Despite still firmly being within the depths of spring the beginning of May heralds the start of the summer season in Slovenia’s Gorenjska-based alpine resorts, all of whose differing expectations for the coming year are shaped by local circumstances.
Notwithstanding the lack of an immediate alpine feel and its overtly touristy outlook Lake Bled continues to pull in the crowds from abroad, its precariously placed castle looming over a lake dominated by pletna operators who ply their trade ferrying wide-eyed guests to one of only Slovenia’s two islands(the other being situated on Maribor’s River Drava). The views of course endure but to drill further down into Bled as a destination will perhaps disappoint those planning an extended stay in a resort dominated by a tired shopping centre, several brutalist lakeside hotels and an unpleasantly busy road that skirts the lake’s southeastern flank. Whilst Bled has an unparalleled array of tourist accommodation that has predominantly weathered the financial storm engulfing hotels in Bohinj, Pokljuka and Kranjska Gora much of their trade consists of camera-toting Japanese and American tour groups who are often already casting a restless eye onto the next stop on their itineraries. Bled can though also rely upon intermittent patronage from the rowing fraternity who in May will account for 700 tourist nights, when the World Cup circuit pays one of its regular visits.
Kranjska Gora’s situation close to the Austrian and Italian borders make it an ideal base for touring the wider area. Much of its trade emanates from Italy and Germany although many visitors are domestic, perhaps, as with Bohinj, betraying the inconvenient truth regarding a paucity of accommodation that isn’t either shut or in dire need of renovation. The spectacular views surrounding KG are an undoubted virtue but in common with most alpine resorts, the capricious nature of the weather will compromise the activities of those who come for rafting, canyoning and other high-adrenalin sports.
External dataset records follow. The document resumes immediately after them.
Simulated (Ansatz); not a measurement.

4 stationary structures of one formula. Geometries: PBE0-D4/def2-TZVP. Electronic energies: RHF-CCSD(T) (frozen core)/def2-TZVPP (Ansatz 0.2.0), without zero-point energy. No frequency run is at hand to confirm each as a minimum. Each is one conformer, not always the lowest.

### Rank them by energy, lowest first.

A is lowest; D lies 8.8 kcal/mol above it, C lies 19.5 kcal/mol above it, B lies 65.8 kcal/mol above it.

Bohinj’s problems have been well documented but solutions seem to be in short supply. Popular with day-tripping Slovenian’s keen to sample a more authentic alpine atmosphere, Bohinj is as diametrically opposed by being Bled’s antithesis as can be imagined, especially with little more than 20 km separating the two settlements. Taking the Bohinjska Bistrica-based Eco Park Hotel out of the reckoning the number of tourist beds in and around the immediate environs of Lake Bohinj are at their lowest level for the last sixteen years that I’ve been travelling to the region. Ribcev Laz is again an essential stopping off point for the aforementioned Bled-based tour groups but once the dinner gong has sounded, the vast majority of foreign tour-groups are enjoying dinner in Bled’s Grand Hotel Toplice or already on their way to Croatia’s coastline. Whilst to criticise Bohinj’s tourist office for sleepwalking into the area’s current malaise could in someways be justified but with two thirds of the area being located within Triglav National Park controlled territory, this ‘privilege’ has seemingly stymied growth and made it possible for ordinary citizens to mend their damaged properties only once they’ve scythed through seemingly impenetrable layers of red tape. Nobody can claim the TNP’s formation and mission statement to protect the area have proved to be mistakes but the irony isn’t lost on the Bohinjci that the very legislation to safeguard the region has in fact strangling the lifeblood from it, especially while such iconic hotels of yesteryear as the Zlatorog and Bellevue are allowed to deteriorate further from their already near derelict states.
Whilst Bohinj’s tourist office is making all the right noises in their attempts to arrest a sharp year on year decline in visitor numbers, a fresh approach to more effectively connect with foreign markets will fall on stony ground if the numerous differences between Bohinj’s Municipality and the Triglav National Park authority cannot be resolved. It is surely incumbent on the local authority to apply for state aid to acquire the ailing Zlatorog and Bellevue, much in the same way Bovec has sourced €3 million of central funding to resurrect its dormant Kanin cableway. Without an immediate upturn in fortunes for Bohinj’s tourism sector it is difficult to see how the limited power wielded by its tourism office can stimulate a renaissance for the area.